Edgar Allan Poe and Emily Dickinson: Poets Who Shaped the Romantic Era
The Romantic Era was a literary movement that ignored the ideologies of classicism, order, and reason that defined literature from the 1600s and throughout the Enlightenment in the 1700s. Being that it was the largest artistic movement of the late 1700s, its influence was distributed across multiple continents through every artistic aspects into the mid-nineteenth century. Many of its values and beliefs are still seen in modern works in today’s literature. The movement brought to a more mysterious, imaginative, and emotional feel across Europe and the Americas. Intertwining with Gothic Literature, Romanticism also introduce a variation of dark and morbid works of art within its subgenre, Dark Romanticism, which brought forth authors and poets like those of Emily Dickinson and Edgar Allan Poe who often wrote about death and had the ability to draw abstract concepts with concrete images. Romanticism ultimately accounts for modern American emphasis on the individual, the rights of privacy, and the idea of dreams becoming reality.
Edgar Allan Poe isone of the most well known American Romantic who heavily took part in and influenced Gothic Literature. His poems and short stories explore a dark side of the Romantic imagination, dealing with deformations, supernatural entities, morbid ideology, and horrific ordeals. Poe also rejected the rational and the intellectual and closely connected with the instinctive and emotional characteristics of the Romantic Movement. Poe often emphasized that discussing the truths of opinions and reasonable elements did not have a place in artistic works. He believed that art should be closely interweave with the emotions, since the greatest works of art often had a direct impact on one’s emotions. A scholar named Rob Velella states that “Dark Romantic writers are willing to portray these evil sides of mankind – the murderous, the abusive, the guilt-ridden, the sinful, the ambitious” and Poe thoroughly distributes these themes throughout his works, like “The Cask of Amontillado” which excellently summarizes the idea of Dark Romanticism, focusing on mental insanity and physical horror.

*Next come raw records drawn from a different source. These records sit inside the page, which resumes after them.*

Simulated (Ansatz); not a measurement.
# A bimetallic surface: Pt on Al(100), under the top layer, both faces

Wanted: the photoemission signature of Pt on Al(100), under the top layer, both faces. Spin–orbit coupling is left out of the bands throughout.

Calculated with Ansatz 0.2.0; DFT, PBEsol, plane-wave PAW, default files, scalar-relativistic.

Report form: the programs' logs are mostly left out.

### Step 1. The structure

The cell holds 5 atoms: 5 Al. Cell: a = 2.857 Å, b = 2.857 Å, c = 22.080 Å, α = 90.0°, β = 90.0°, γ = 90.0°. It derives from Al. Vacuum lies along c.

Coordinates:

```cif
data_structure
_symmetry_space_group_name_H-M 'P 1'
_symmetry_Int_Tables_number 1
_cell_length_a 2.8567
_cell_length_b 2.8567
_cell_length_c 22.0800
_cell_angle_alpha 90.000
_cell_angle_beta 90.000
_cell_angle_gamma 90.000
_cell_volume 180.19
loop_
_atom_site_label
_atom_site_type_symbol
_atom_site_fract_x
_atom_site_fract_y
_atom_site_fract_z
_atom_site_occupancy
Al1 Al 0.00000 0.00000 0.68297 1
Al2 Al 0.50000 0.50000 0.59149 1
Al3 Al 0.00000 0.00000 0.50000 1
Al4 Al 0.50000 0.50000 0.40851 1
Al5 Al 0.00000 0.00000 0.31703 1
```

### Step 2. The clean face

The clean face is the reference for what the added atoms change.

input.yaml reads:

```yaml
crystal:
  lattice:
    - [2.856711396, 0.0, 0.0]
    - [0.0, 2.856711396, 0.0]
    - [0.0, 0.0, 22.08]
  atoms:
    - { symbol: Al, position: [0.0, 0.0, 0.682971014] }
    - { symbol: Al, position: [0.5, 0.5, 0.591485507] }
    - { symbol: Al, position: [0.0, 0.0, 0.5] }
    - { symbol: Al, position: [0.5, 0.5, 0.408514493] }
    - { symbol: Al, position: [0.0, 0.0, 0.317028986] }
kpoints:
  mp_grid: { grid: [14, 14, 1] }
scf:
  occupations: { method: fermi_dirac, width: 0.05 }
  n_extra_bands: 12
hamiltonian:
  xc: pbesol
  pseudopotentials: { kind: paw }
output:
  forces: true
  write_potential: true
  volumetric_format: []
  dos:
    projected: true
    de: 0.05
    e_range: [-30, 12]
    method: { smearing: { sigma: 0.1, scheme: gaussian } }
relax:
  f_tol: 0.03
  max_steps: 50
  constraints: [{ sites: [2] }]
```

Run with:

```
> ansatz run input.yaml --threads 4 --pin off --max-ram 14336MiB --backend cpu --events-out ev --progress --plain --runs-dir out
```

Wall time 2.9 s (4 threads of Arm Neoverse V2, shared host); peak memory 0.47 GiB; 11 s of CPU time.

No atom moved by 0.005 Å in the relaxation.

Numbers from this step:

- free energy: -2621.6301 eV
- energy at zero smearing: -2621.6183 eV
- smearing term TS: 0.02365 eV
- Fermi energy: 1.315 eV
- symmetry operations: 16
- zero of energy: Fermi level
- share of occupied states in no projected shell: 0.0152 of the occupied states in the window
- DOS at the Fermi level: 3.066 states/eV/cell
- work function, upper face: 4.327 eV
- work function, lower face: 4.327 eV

Beginning his story with “The thousand injuries of Fortunato I had borne as best I could; but when he ventured upon insult, I vowed revenge…I must not punish, but punish with impunity” (Poe, 14), suggests to the readers that one of the story’s main themes will have to do with the acts of revenge which is typically conveyed by murder in the works of Edgar Allan Poe. The darkness and emotional aspects of this particular story make it a great case in point of Romanticism since it contains the horror and sin that is appropriately associated with this particular movement. In Edgar Allan Poe's 'The Tell-Tale Heart', displays the narrator as a man that makes rash decisions influenced by his intuition and emotion. The idea of ignoring one’s rational and intellectual thoughts in favor of one's own emotions conforms with the elements of romantic writing. The Dark Romanticism period has been defined by G. R. Thompson, an English professor at Purdue University, who has published many studies of Edgar Allan Poe, including Poe’s Fiction: Romantic Irony in the Gothic Tales, Essays and Reviews of Edgar Allan Poe.
Thompson’s perception of the Dark Romanticism period has been sated as, “Fallen man's inability fully to comprehend haunting reminders of another, supernatural realm that yet seemed not to exist, the constant perplexity of inexplicable and vastly metaphysical phenomena, a propensity for seemingly perverse or evil moral choices that had no firm or fixed measure or rule, and a sense of nameless guilt combined with a suspicion the external world was a delusive projection of the mind—these were major elements in the vision of man the Dark Romantics opposed to the mainstream of Romantic thought. ” which is a valid description of the work of Poe, including “The Tell-Tale Heart”. Another example of works that shaped the Romantic literary movement is the variety of poems by Emily Dickinson. In her poem, “Because I Could Not Stop For Death”, based on the death of her cousin who unexpectedly passed when she went for a carriage ride with a male caller, relates to Romanticism since it stresses intense emotion as a source of aesthetic experience, placing emphasis on emotions like those of sadness, horror, and the wonder encountered when confronting the sublimity of nature.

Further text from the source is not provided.